5.2. The Median-dip-filter
The median dip filter is a data-driven tool and yields a cleaned-up seismic data volume in which coherent events are enhanced and randomly distributed noise is suppressed. The filter increases the general interpretability of the seismic data and improves the performance of automatic horizon trackers. Basically the filter collects all amplitudes inside a disc with user-specified search radius and replaces the value at the center by the median value of the amplitudes. The search disc follows the local dips from the steering cube.
The filter, in combination with the steering cube works as follows:
A search radius is defined.
From a starting position we extract the first amplitude.
The local dip and azimuth is followed to the next trace.
The interpolated amplitude at this point is extracted.
Step 3 and 4 are repeated for all traces inside the search radius (see Figure).
The amplitude at the starting position is replaced with the median value of all extracted amplitudes.
Points 2 to 6 are repeated for all samples in the cube.
Filter input for a 4-trace radius which corresponds to 57 points. Note that the disk is neither flat, nor horizontal but follows the seismic events from trace to trace.
A median value can be defined as the value associated with the central position of a ranked series. So, if we rank all N amplitudes from smallest to largest number than we find the median value by taking the value at position (N+1)/2, where N is an odd number. To understand the effect of a median filter, let us assume we are filtering a seismic event with a 3-points median filter. The event, e.g. the amplitudes along a horizon is given by the following series:
...0,0,1,0,0,1,1,3,1,0,1,1,1,.......
The 3-points median filtered response is given by:
....0,0,0,0,0,1,1,1,1,1,1,1,1,.......
To check this take 3 consecutive input numbers, rank them and output the value in the middle, then slide your input set one position and repeat the exercise.
Please observe that:
Events smaller than half the filter length are removed (e.g. the 1 on the left and 0 on the right)
Noise bursts are also removed (the value 3) and
Edges are preserved (the break from mainly zeros to mainly ones stays exactly at the same position. In other words no filter tails are introduced).
5.2.1. Example results
The following figures show an example of the effect of a 57-points (4 trace radius) filter.

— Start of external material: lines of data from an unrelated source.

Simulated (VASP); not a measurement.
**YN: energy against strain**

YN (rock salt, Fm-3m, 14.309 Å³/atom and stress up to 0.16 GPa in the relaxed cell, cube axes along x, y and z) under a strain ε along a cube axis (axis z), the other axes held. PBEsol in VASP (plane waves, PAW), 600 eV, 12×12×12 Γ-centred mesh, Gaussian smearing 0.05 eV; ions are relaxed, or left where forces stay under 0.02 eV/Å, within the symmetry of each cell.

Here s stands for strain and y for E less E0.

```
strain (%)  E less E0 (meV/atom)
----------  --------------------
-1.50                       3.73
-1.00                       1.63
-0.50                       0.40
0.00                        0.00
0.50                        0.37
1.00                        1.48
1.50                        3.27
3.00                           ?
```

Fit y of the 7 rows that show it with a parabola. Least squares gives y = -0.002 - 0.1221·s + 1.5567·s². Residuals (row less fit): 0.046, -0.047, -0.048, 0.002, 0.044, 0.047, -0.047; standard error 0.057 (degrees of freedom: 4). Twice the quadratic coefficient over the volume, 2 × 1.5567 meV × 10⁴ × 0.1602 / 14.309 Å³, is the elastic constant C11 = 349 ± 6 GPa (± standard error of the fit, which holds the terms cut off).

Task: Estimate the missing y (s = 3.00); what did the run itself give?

5.2.2. Create the Median dip filter yourself
In OpendTect filters are integrated with attribute extractions. The advantage of this approach is that all attributes can be filtered separately without creating intermediate results first. To apply a median filter to a seismic data set you define the median filter as an attribute in the active attribute set. Start the attribute definition module (icon or Attributes option, Processing menu). Select an existing attribute set, or create a new one. Specify Volume statistics as attribute type, select the input seismic and specify output = median. Set the search radius e.g. 4x4 and specify the time gate as [0,0]. Select the steering cube and specify Full steering as the steering mode. A time-gate of [0,0] means that effectively the filter input is collected along a disk. Full steering means that the disk is curved according to the local dip information (see also Section 2.2).
To apply the filter interactively, use the plane viewers in one or more scenes. For a good comparison between filtered and unfiltered displays, scale the data similarly (clipping option, right-hand mouse button on the color bar). To apply to a volume, select Volume output from the Processing menu, specify the median dip filter attribute as 'Quantity to output'.
5.2.3. Note
As an alternative, one could also use the Edge Preserving filter described by Li You et al. in The Leading Edge of February 2002. Just like the median dip filter, this Edge Preserving filter is included in the Evaluate Attributes default attribute set. It uses the Position attribute to locate the area where the variance in seismic amplitude is lowest, and outputs the average amplitude at that location to the current sample location.